What a difference 120 years can make when you don’t cut down all the trees.
Our historic image was taken around 1885 by Gilbert Horton, Snohomish’s resident pioneer photographer who we introduced to you last month with his image of the intersection at Second Street and Avenue D.
This month’s photograph is mounted on cream-colored cardboard with the hand-written notation at the bottom, Downtown Snohomish, 1882, and At the Foot of Maple Avenue. On the reverse is a stamped impression of elaborate typography that reads, “Palace Floating Gallery, Horton & Lewis, Proprietors, Puget Sound, Instantaneous Portraits and Landscapes.”
According to newspaper accounts at the time, it has been established that Gilbert Horton operated the photo studio on a barge between the years 1884 and 1888. Of course, he could have taken the image earlier, although we are not certain when Horton first arrived in Snohomish; but then didn’t get around to mounting it until he owned the Floating Gallery and had the fancy studio stamp made. Solving these little puzzles is the fun of historical research.

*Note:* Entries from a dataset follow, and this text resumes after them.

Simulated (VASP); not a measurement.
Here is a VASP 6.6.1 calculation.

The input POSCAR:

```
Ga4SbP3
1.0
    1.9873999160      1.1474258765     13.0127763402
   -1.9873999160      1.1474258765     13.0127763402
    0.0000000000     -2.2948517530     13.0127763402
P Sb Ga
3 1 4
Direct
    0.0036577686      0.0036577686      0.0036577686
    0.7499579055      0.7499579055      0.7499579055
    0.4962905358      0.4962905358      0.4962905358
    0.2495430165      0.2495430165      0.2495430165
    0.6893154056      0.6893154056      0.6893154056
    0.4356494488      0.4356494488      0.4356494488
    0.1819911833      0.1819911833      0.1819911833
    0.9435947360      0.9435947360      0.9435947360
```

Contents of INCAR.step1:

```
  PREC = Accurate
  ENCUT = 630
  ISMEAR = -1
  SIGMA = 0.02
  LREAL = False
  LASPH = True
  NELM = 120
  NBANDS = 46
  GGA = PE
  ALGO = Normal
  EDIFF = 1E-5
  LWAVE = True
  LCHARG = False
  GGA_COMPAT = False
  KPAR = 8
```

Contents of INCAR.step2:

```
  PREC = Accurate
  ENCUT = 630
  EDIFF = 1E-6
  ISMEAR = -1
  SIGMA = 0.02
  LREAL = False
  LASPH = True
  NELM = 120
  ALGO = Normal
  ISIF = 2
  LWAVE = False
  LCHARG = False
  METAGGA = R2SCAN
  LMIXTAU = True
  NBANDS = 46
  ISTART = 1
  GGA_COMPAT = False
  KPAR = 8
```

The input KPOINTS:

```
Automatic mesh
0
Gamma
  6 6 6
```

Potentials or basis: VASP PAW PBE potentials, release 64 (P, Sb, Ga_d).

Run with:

Since all of “downtown Snohomish” was built of wood, none of the structures pictured are still standing. We need to remember that nearly everything, as well as, everybody, arrived by the river in early Snohomish and that the riverside buildings were primary warehouses, built quickly to handle the ever-increasing supplies required to support the rapid growth of our young city.
In those busy times, it would have been impossible to imagine a leisurely walk on a sun-dappled path alongside the river, beneath the tall, gently swaying Cottonwoods, and that only peek-a-boo views of downtown Snohomish and the river would be available from the foot of Maple Avenue.
Published in the Snohomish County Tribune, July 18, 2007.